That theory is worthless. It isn't even wrong! —Wolfgang Pauli
Scientists and philosophers are always searching for simplicity. They're happiest when each new thing can be defined in terms of things that have already been defined. If we can keep doing this, then everything can be defined in successive layers and levels. This is how mathematicians usually define numbers. They begin by defining Zero — or, rather, they assume that Zero needs no definition. Then they define One as the successor of Zero, Two as the successor of One, and so on. But why prefer such slender chains? Why not prefer each thing to be connected to as many other things as possible? The answer is a sort of paradox. As scientists, we like to make our theories as delicate and fragile as possible. We like to arrange things so that if the slightest thing goes wrong, everything will collapse at once!
Why do scientists use such shaky strategies? So that when anything goes wrong, they'll be the first to notice it. Scientists adore that flimsiness because it helps them find the precious proofs they love, with each next step in perfect mesh with every single previous one. Even when the process fails, it only means that we have made a new discovery! Especially in the world of mathematics, it is just as bad to be nearly right as it is to be totally wrong. In a sense, that's just what mathematics is — the quest for absolute consistency.
But that isn't good psychology. In real life, our minds must always tolerate beliefs that later turn out to be wrong. It's also bad the way we let teachers shape our children's mathematics into slender, shaky tower chains instead of robust, cross-connected webs. A chain can break at any link, a tower can topple at the slightest shove. And that's what happens in a mathematics class to a child's mind whose attention turns just for a moment to watch a pretty cloud.
Teachers try to convince their students that equations and formulas are more expressive than ordinary words. But it takes years to become proficient at using the language of mathematics, and until then, formulas and equations are in most respects even less trustworthy than commonsense reasoning. Accordingly, the investment principle works against the mathematics teacher, because even though the potential usefulness of formal mathematics is great, it is also so remote that most children will continue to use only their customary methods in ordinary life, outside of school. It is not enough to tell them, Someday you will find this useful, or even, Learn this and I will love you. Unless the new ideas become connected to the rest of the child's world, that knowledge can't be put to work.

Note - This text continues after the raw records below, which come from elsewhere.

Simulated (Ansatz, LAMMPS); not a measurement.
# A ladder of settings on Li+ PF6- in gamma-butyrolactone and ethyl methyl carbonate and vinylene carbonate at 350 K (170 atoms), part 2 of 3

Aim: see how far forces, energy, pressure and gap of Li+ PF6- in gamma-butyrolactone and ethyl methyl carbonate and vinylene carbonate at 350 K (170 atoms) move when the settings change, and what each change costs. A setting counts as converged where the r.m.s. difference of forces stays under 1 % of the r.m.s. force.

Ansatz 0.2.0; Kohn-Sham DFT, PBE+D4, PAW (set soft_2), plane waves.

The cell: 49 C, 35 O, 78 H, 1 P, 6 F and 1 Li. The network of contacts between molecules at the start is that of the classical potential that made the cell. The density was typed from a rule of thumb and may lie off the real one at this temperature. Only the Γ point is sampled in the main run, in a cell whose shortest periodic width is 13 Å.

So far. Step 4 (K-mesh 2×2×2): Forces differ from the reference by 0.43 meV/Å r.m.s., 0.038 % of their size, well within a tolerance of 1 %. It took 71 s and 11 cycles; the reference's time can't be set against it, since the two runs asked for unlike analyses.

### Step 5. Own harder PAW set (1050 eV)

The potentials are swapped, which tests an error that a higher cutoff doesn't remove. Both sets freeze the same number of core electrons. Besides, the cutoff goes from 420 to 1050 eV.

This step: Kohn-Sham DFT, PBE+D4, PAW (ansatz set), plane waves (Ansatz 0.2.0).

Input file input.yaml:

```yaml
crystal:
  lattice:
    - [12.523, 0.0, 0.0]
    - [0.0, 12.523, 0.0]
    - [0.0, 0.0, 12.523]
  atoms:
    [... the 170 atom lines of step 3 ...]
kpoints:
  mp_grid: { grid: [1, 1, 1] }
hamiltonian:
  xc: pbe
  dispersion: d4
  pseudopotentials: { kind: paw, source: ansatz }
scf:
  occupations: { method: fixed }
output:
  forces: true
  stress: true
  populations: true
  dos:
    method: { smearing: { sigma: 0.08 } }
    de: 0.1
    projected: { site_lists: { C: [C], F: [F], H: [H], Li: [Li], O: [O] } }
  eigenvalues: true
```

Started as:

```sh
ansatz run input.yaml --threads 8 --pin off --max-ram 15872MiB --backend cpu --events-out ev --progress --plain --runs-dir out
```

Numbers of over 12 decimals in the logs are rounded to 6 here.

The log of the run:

The ordinary goals of ordinary citizens are not the same as those of professional mathematicians and philosophers — who like to put things into forms with as few connections as possible. For children know from everyday experience that the more cross-connected their common-sense ideas are, the more useful they're likely to be. Why do so many schoolchildren learn to fear mathematics? Perhaps in part because we try to teach the children those formal definitions, which were designed to lead to meaning-networks as sparse and thin as possible. We shouldn't assume that making careful, narrow definitions will always help children get things straight. It can also make it easier for them to get things scrambled up. Instead, we ought to help them build more robust networks in their heads.